Press Release

WASHINGTON (December 15, 2011) — The news from Capitol Hill today is disappointing. When presented with tough choices in negotiating this year’s federal spending bill — as filed last night — the U.S. House of Representatives took the low road, making cuts to the Federal Pell Grant Program that will hit some of America’s most disadvantaged college students the hardest.

Rather than find cost savings in other places — for example, trimming higher education tax credits for families with six-figure incomes — they chose to dim the promise of college opportunity for many low-income and working-class students who are trying to earn their way into the middle class. That’s not just unfair; it’s economically dangerous.

A recent study from Georgetown University found that the U.S. economy is going to be short about 3 million college-educated workers by 2018. And as tuition rates skyrocket — increasing nearly twice as fast as healthcare costs and more than four times faster than inflation — America’s low- and moderate-income college students are struggling to keep up. Last year, student loans surpassed credit cards as our nation’s top source of personal debt.

So it should come as no surprise that, in this country, you’re 10 times more likely to have a bachelor’s degree by age 24 if your parents are wealthy than if they are poor. To become the nation that we hope to be, and to get our economy to where it needs to be, we must widen pathways to college degrees, not narrow them. But by changing Pell’s eligibility criteria, the 2012 spending proposal does exactly that.

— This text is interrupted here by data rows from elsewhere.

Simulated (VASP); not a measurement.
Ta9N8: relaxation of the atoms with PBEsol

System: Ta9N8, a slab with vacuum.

The new bill reduces the number of semesters that a student can qualify for support, and adds additional paperwork to the application process for some low-income students. These changes to the Pell program erect new barriers to opportunity and prosperity, particularly for many first-generation college aspirants who are working to break the cycle of poverty. That’s harmful not just to them, but to our struggling economy as well.

As damaging as this proposal is, it could have been far worse. The original spending plan passed by the House earlier this year would have booted more than half a million students out of the Pell program in the next few months. It called for punishing changes to the program’s income protection regulations, changes that would have had a seismic impact on the millions of Pell recipients who are working their way through school. It also would have reduced grants for those who rely on Social Security or other benefits to make ends meet

Those of us who’ve been afforded the kind of education that allowed us to participate in the debate over Pell funding may find comfort in knowing the bill is not as bad as it might have been. But the students who will be hurt by the changes being made to the program today will know no such comfort.